Peter Lynch Quotes of the Day
"A lot of people think long-term investing is three weeks from next Wednesday, but when I talk about long-term investing I mean 5, 10, 20 years. During that length of time the market can experience ups and downs due to what I call "background noise." Events occur – hurricanes, wars, political instability, currency and bank crises – that make investors nervous and cause market volatility. It does get nasty at times, but it shouldn't cloud investors' judgments about thinking long-term. The key organ here is your stomach. Everyone has the brainpower, but not everyone has the stomach for it." ~ Peter Lynch
Staying focused over the long haul is easier said than done when it comes to investing in individual stocks. Numerous stocks are pushing all-time highs, and a correction will inevitably come about at some point (when, or how severe, is all speculation). In the midst of market volatility, Peter Lynch urges investors to see a stock not as lottery ticket, but as ownership in a business.
My application of this strategy is pretty simple, inspired by Lynch and the Fool's own TMF1000. If I see a superior business trading at a reasonable level, and have cash available, I open an intial position in the business. In the meantime, I add cash to my portfolio as time (and my ginormous college wage) allows. Should the market correct, I will reevaluate my holdings to identify which superior businesses are placed on the discount shelf thanks to Mr. Market. Stock market corrections are the friend of long-term investors.

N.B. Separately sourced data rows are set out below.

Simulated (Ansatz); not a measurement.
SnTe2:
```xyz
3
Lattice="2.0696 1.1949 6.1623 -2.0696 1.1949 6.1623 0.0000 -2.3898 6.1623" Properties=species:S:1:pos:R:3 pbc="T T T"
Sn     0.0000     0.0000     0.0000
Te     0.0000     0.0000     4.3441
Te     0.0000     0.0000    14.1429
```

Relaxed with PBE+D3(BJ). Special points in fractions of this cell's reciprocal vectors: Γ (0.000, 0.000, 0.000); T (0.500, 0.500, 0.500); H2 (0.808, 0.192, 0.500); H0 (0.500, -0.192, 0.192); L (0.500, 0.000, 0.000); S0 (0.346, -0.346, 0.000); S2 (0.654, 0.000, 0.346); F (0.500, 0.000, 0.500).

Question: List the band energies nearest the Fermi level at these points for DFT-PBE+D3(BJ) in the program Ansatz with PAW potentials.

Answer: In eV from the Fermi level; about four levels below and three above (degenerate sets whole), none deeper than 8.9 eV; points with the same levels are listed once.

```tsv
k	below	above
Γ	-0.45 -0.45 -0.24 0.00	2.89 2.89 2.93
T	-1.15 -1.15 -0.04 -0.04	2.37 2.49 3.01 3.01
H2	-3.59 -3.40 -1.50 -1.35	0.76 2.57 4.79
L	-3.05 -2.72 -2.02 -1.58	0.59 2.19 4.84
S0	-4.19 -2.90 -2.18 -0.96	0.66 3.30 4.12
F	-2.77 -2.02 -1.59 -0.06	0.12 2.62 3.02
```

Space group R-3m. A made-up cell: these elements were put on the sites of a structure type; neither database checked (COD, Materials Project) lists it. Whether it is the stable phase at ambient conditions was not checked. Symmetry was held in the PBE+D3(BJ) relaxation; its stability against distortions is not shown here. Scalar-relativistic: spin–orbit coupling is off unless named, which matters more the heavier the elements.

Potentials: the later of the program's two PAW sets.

"Time is on your side when you own shares of superior companies." ~ Peter Lynch
My rule of thumb follows what investing greats, such as Lynch and Warren Buffett, encourage: any money invested in stocks should be money you can reasonably do without for at least ten years. Invest an amount you are comfortable with (and could stomach to see in the red), and consider the possibility of purchasing (or reinvesting in) quality businesses that get unnecessarily hammered by the market.
"The bottom line is to have a responsible plan for your investments and know what you own and why you own it. There's too much at stake not to." ~ Peter Lynch
Whatever might be ahead for the market, keep focused on the businesses behind the stocks, invest responsibly and, most importantly, stay Foolish.